Learn to Make a Sensational Chicken Fricassee

Chicken is a favorite in our house. There are just so many ways to cook poultry. This week a fricassee – meaning meat browned and then cooked in a white sauce. It’s a homey, old time kind of dish. Just perfect for winter.

Although I do buy chickens parts (legs, thighs, breasts) individually, more often than not I just buy a whole bird. Usually a whole chicken is cheaper, and it’s not hard to break it down. One of my favorite things is to cut our the backbone then spatchcock it open and flat for grilling or baking.

Anyway, for a fricassee you need parts.

If you don’t want to use a whole chicken, then quartered legs, thighs or breasts, all bone in and skin on, would work. I try to cut the bird into 8 parts: 2 thighs, 2 drumsticks, and each breast side cut into 2 for 4 pieces. This keeps the piece sizes about the same for even cooking, and if edible for someone who does not want a large chunk of breast.

Backbone removed, and the breast split into 2 halves
One Half is quartered

A heavy pair of kitchen shears which come apart for easy cleaning, poultry shears or a meat cleaver will assist in cutting up a chicken.

And since most chickens come with the giblets, I can save the backbone, neck and giblets in the freezer, then make stock, or giblet gravy or stuffing when I have time. A bonus for my money.

The chicken in dredged in seasoned flour,then saute quickly to brown the skin.

Dredged in seasoned flour ready to saute

Use a large skillet or Dutch Oven

The fricassee chicken can be browned in a large skillet – I use my beloved cast iron chicken fryer , which lives on my stove top to brown the chicken in batches. I also tend to put this much chicken into my Dutch oven to bake. Otherwise you could fry up in a smaller skillet then put everything in a casserole dish to bake.

The bacon is cooked first so the bacon grease can be used to saute vegetables and later the chicken. More flavor!! I had in the fridge half a red onion and half a yellow onion, so I used both plus some mushrooms for the gravy base.

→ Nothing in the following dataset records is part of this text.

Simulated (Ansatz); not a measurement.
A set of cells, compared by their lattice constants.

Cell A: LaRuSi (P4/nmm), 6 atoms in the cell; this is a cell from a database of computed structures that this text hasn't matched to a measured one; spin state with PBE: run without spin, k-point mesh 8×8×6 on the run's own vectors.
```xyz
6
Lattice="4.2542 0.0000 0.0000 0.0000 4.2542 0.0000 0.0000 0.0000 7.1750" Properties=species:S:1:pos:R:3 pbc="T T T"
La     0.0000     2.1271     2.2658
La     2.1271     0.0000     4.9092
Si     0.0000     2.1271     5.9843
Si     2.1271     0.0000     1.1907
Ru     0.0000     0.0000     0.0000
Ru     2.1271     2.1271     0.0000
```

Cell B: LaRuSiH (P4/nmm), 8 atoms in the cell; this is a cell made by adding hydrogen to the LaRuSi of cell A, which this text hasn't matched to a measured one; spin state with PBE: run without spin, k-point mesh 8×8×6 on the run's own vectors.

bacon cooked to render the fat for browning the chicken
Next, in go the onions and mushrooms
the sauce made in the Dutch oven

Once the onions and mushrooms have softened, in goes the wine – let it simmer a few minutes to reduce and lose some of the alcohol. Then the chicken soup and stock go in. Then pile in the chicken. I keep the pieces with the most skin on top, as the baking will crispy up the skin even more.

Chicken browned then nestled into the pot
Deliciousness comes out of the oven

If you prefer to not use white wine, then replace it with more chicken stock. To elevate flavors even more, add in your preferred seasonings: Italian herb mix, crushed juniper berries, Za’tar, or go Oriental with ginger and 5 spice powder. Use your imagination, follow your palate and have fun. That’s what cooking for loved ones is all about.

Tonight I served it with a few noodles – scoop out as much or as little sauce as you want to go on the chicken and pasta. Also good with the chicken over spaghetti!

Fox Pines Sensational Chicken Fricassee

A great way to serve a whole chicken in serving size pieces, in a white sauce that goes well with noodles, spaghetti or penne pasta.
Course Main Course
Cuisine American
Keyword baked chicken casserole, chicken fricassee, easy chicken main dish

Ingredients

  • 1 whole chicken cut into 8-10 pieces skin on
  • ¾ cup flour
  • 1 tsp salt kosher preferred
  • 1 tsp pepper
  • ½ tsp granulated garlic/garlic powder
  • ½ tsp smoked paprika
  • 4-5 tbsp olive oil
  • ½ lb bacon or at least a few slices, sliced into ¼” strips
  • 1 large onion sliced
  • 4 oz mushrooms sliced.
  • 3 tbsp flour
  • 1 cup good white wine
  • 1 can cream of chicken soup
  • 1 ½ cups chicken stock

Instructions

  1. Preheat oven to 400F
  2. Dredge chicken in the flour and spices (through paprika). In a heavy skillet over med high heat, brown chicken in the olive oil.
  3. In a Dutch oven, cook bacon until desired crispiness. Remove bacon and drain off half of the bacon fat. Sauté onion & mushrooms in the pot . Once they start to caramelize, lower heat to medium low, and add the 3 tbsp. flour, stirring, and cook 3-4 minutes.
  4. Add the white wine and reduce by half. Return the bacon, and add the soup and stock. Season with salt and pepper to taste. Nestle the chicken pieces into the sauce.
  5. Bake 25 minutes at 400F. Reduce temperature to 325F and bake for 2 hours. Chicken should be very tender and sauce should have thickened. Serve over pasta.
  6. Can also be cooked in a slow cooker, but the chicken skin will not stay crispy.

Have some crusty bread and a salad or vegetable side to round this out into a meal.